Art imitating life

By Reyshimar Arguelles

I haven’t seen Parasite, the South Korean film that made Oscar history for being the first foreign language film — and for that matter, the first Asian film — to win Best Picture. Reviews raved about it and self-confessed film snobs celebrated the director Bong Joon-ho for sticking up to the monolith that is white Hollywood.

While everyone was talking about Parasite’s big win, I was wondering if the film itself has anything to do with the Japanese animé Parasyte, which is about shape-shifting aliens that thirst for blood and gore.

But I guess I can be among uncultured people whose only criteria for entertainment include gratuitous amounts of sweaty fight scenes with no real value whatsoever. Or is it simply because I have given up on modern film culture altogether, convinced by the idea that for anything to be praiseworthy, it has to follow a certain formula: a mix of A-list celebrities and talented nobodies wearing period clothing and going over and beyond to be in character.

But Parasite has to be a different specimen altogether, because at first glance, it may seem like the type of film hardly anyone who believes in Hollywood supremacy can appreciate. The fact that it had decimated other contenders during Oscars night has penetrated the egos of foreign moviegoers who couldn’t fathom how a film in another language could wriggle its way to the top and be among such greats as Rocky and The King’s Speech, and even racial narratives such as 12 Years a Slave and Green Book.

There are good films and there are cultural treasures that speak to us at a personal level in an attempt to break apart our biases and leave us glued to a new reality. You know a film is great if it challenges us to make compromises. But isn’t art a process of compromising? Doesn’t it compel us to make sacrifices in the name of higher ideals?
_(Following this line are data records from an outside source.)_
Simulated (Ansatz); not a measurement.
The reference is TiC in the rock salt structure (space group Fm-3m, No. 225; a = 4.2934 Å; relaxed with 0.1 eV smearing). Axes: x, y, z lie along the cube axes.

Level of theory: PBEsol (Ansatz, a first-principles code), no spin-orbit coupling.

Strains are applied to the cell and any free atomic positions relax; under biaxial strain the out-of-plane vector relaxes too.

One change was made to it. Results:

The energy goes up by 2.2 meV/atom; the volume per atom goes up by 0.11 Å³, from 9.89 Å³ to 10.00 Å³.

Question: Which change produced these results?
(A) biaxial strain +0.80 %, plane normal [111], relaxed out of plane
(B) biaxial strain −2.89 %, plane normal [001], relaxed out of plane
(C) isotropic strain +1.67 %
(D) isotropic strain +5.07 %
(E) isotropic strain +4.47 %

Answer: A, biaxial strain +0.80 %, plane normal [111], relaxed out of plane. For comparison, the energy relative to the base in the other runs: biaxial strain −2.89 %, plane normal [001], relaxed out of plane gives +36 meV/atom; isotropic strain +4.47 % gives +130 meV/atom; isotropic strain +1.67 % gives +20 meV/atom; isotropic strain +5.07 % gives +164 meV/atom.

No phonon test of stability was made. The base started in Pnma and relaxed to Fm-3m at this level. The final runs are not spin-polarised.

True, the criteria for “high art” involves such a message of compromise, one that Parasite is able to effectively articulate by describing how the supposed parasites in the film (the Kim family) desperately attempt to detach themselves from their morose situations and experience a life of lavishness (or so I have read from the film’s synopsis). And while the film’s surface-level message about the fruitless attempts to “make it” is clear, it shows us a part of South Korea that is far from its techno-progressive visage, so adored and celebrated by fans outside the peninsula who expect nothing more than beautiful people and clean and efficient public services.

But instead of K-Pop groups and samgyupsal joints, Bong gives us a depressing albeit comedic portrait of a slum family trying to win a semblance of dignity they can never attain while in their decrepit Seoul flat.

Parasite’s triumph during the Oscars exposes, in a way, the excruciating generalizations imposed by Hollywood’s influence on native cinema. In no strict terms does Oscars culture possess a monopoly in preaching about racial divisions, environmental catastrophe, and raising class consciousness. If there is any real need to confront these issues, we cannot find a savior in what Hollywood continues to produce.

Prior to Parasite, there were countless Asian masterpieces that had fallen under the radar, such works as Akira Kurosawa’s Rashomon and Mosef Makhmalbaf’s A Moment of Innocence, hallmarks of cinema in their own right and yet shelved as reference materials for modern filmmakers to imitate.

Parasite has given justice to filmmakers who actually have a say in important issues. At the same time, Bong is able to bring his country out of Blackpink and soju and give it a place for genuine discussion on confronting capital’s influence, even if such a place is populated by influencer-celebrities who think they’re doing the world a favor because they build charities in “feel good” acts of false concern.

 

Parasite is nothing like a “feel good” movie, except that it gives me a good feeling to see movie fans rage about the fact that they cannot process a great film faster than they can read subtitles.